Posted in Books, Statistics, University life with tags , , , , , , , , , , , , , , , , on October 10, 2016 by xi'an

[Here is the discussion Judith Rousseau and I wrote about the paper by Mathias Drton and Martyn Plummer, a Bayesian criterion for singular models, which was discussed last week at the Royal Statistical Society. There is still time to send a written discussion! Note: This post was written using the latex2wp converter.]

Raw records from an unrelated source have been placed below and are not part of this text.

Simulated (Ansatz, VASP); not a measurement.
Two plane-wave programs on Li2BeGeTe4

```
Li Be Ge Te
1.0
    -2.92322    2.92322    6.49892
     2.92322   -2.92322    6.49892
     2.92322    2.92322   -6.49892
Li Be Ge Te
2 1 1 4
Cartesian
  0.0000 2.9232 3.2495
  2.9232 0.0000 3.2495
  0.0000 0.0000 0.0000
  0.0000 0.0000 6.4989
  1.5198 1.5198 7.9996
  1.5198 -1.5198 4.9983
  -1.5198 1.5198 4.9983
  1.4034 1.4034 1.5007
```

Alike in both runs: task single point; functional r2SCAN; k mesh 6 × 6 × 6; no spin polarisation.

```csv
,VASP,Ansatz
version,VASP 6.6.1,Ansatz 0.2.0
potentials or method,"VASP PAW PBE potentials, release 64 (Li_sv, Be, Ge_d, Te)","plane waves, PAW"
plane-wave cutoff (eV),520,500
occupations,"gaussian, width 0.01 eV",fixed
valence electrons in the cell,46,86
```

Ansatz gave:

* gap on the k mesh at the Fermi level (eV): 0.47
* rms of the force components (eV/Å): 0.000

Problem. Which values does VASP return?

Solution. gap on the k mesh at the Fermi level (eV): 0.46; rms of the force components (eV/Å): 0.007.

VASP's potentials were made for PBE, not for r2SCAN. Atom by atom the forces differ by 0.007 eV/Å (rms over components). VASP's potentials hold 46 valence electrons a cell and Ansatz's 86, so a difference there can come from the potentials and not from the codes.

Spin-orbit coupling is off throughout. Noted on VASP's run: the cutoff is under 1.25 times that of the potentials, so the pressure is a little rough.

It is a well-known fact that the BIC approximation of the marginal likelihood in a given irregular model ${\mathcal M_k}$ fails or may fail. The BIC approximation has the form

$\displaystyle BIC_k = \log p(\mathbf Y_n| \hat \pi_k, \mathcal M_k) - d_k \log n /2$

where ${d_k }$ corresponds on the number of parameters to be estimated in model ${\mathcal M_k}$. In irregular models the dimension ${d_k}$ typically does not provide a good measure of complexity for model ${\mathcal M_k}$, at least in the sense that it does not lead to an approximation of

$\displaystyle \log m(\mathbf Y_n |\mathcal M_k) = \log \left( \int_{\mathcal M_k} p(\mathbf Y_n| \pi_k, \mathcal M_k) dP(\pi_k|k )\right) \,.$

A way to understand the behaviour of ${\log m(\mathbf Y_n |\mathcal M_k) }$ is through the effective dimension

$\displaystyle \tilde d_k = -\lim_n \frac{ \log P( \{ KL(p(\mathbf Y_n| \pi_0, \mathcal M_k) , p(\mathbf Y_n| \pi_k, \mathcal M_k) ) \leq 1/n | k ) }{ \log n}$

when it exists, see for instance the discussions in Chambaz and Rousseau (2008) and Rousseau (2007). Watanabe (2009} provided a more precise formula, which is the starting point of the approach of Drton and Plummer:

$\displaystyle \log m(\mathbf Y_n |\mathcal M_k) = \log p(\mathbf Y_n| \hat \pi_k, \mathcal M_k) - \lambda_k(\pi_0) \log n + [m_k(\pi_0) - 1] \log \log n + O_p(1)$

where ${\pi_0}$ is the true parameter. The authors propose a clever algorithm to approximate of the marginal likelihood. Given the popularity of the BIC criterion for model choice, obtaining a relevant penalized likelihood when the models are singular is an important issue and we congratulate the authors for it. Indeed a major advantage of the BIC formula is that it is an off-the-shelf crierion which is implemented in many softwares, thus can be used easily by non statisticians. In the context of singular models, a more refined approach needs to be considered and although the algorithm proposed by the authors remains quite simple, it requires that the functions ${ \lambda_k(\pi)}$ and ${m_k(\pi)}$ need be known in advance, which so far limitates the number of problems that can be thus processed. In this regard their equation (3.2) is both puzzling and attractive. Attractive because it invokes nonparametric principles to estimate the underlying distribution; puzzling because why should we engage into deriving an approximation like (3.1) and call for Bayesian principles when (3.1) is at best an approximation. In this case why not just use a true marginal likelihood?

1. Why do we want to use a BIC type formula?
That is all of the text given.